LEADERS of a local authority set to levy the second lowest council tax in the North-East have raised concerns public services could still be declining in the mid-2030s.

Ahead of Darlington Borough Council’s cabinet recommending increasing council tax by 2.99 per cent for the coming year, leader Councillor Stephen Harker said Brexit-related economic turmoil could hit the pockets of residents and the authority in the long-term.

After the meeting heard suggestions that it could be 15 years before councils in the North-East recover from Brexit, Cllr Harker said: “I frankly don’t think it will be until much much longer than that. I think we face many years of decline to public services.”

He said while 58 per cent of the council’s funding was generated through council tax – in the North-East only Sunderland has a lower rate then Darlington – and the bulk of the remainder came from business rates.

Cllr Harker said: “If we see our economy decline drastically, we will see a major part of our funding fall away and the burden that will onto residents will only increase. The only alternative would be a further slashing to services.

“Bearing in mind this local authority, as with many other local authorities, are at a point where they can barely afford statutory services I fail to see how we can significantly reduce our expenditure any further, but we must as we face a funding gap of around £5m at the end of the four-year plan.”

Opposition councillors issued warnings that there was an overwhelming amount of doubts enveloping the authority’s financial plans.

Tory councillor Charles Johnson said: “The Conservative group is saying what we are really looking is one achievable budget and three forecast budgets which will be particularly subject to external pressure, such as Brexit. Under these circumstances we are concerned and we think it would be wrong to support the recommendations without it being made clear budgets for years two, three and four are based on best current estimates.”

Independent councillor Alan Coultas added: “This plan faces massive risk and against this we have to question whether impacted by chaotic government the risk contingencies have been set high enough.”

The authority’s Labour leadership said the council regularly reconsidered and reviewed its financial plans and Brexit was just one of a number of macro-economic factors that would affect Darlington’s economy.
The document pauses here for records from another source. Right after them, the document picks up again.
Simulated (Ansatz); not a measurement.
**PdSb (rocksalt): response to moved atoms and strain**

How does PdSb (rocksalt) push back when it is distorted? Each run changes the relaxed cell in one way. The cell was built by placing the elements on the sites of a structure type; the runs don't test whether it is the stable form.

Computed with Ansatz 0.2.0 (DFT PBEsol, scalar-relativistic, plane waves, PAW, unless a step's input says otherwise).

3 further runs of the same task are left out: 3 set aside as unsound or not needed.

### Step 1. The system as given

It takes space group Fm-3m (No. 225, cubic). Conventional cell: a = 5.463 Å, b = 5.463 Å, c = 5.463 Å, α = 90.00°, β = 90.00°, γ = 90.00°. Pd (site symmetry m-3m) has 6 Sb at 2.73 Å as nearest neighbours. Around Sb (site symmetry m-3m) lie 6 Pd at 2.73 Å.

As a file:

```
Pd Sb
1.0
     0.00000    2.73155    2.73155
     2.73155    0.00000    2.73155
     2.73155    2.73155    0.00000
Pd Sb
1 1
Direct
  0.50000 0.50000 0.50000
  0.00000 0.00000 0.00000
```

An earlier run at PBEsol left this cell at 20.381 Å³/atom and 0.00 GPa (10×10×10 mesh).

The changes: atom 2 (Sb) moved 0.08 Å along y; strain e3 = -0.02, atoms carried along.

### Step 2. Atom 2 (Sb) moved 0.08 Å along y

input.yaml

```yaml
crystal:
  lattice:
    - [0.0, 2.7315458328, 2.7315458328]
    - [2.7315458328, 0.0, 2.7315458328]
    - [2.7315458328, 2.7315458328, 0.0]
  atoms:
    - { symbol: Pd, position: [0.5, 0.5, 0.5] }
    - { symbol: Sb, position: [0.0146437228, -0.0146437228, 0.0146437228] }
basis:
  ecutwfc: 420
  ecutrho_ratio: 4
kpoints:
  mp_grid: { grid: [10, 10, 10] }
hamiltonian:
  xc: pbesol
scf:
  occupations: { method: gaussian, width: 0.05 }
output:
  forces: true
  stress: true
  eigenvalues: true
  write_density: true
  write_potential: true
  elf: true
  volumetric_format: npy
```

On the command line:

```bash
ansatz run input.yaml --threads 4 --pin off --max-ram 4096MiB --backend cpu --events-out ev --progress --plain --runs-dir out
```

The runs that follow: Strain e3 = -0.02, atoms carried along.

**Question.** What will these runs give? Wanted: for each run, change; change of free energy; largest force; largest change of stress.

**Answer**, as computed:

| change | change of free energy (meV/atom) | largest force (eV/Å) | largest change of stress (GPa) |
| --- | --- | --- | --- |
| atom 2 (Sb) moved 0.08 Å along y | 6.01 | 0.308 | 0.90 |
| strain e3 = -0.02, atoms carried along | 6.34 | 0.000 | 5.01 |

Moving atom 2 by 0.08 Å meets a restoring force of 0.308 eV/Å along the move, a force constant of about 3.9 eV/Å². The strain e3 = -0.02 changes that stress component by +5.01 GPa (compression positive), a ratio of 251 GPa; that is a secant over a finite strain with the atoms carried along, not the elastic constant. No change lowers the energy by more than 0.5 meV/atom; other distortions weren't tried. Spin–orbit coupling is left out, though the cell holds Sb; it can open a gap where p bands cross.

Cllr Harker said it remained financially prudent for the council to plan its finances four years in advance, but the plan flagged up risks facing the council.

Replying to Cllr Johnson, he said: “I don’t really understand what you suggest we do. Just present a single year’s budget and keep our fingers crossed? This is a good attempt given what we do know and the uncertainty we are aware of, in producing a plan for four years.

“In the budget in the autumn, your Government said austerity was over. I think that was appalling thing to say. It gave people particularly in the North-East a lot of false hope. Austerity is not over. We are still facing funding cuts and will do at the end of this four-year financial plan. It will be many years before we can get back to the levels of provision protecting vulnerable people as we were in 2010.”

Councillor Nick Wallis added: “None of us have a crystal ball. At the time this was drafted and where we sit here today this is the best guess we can make.”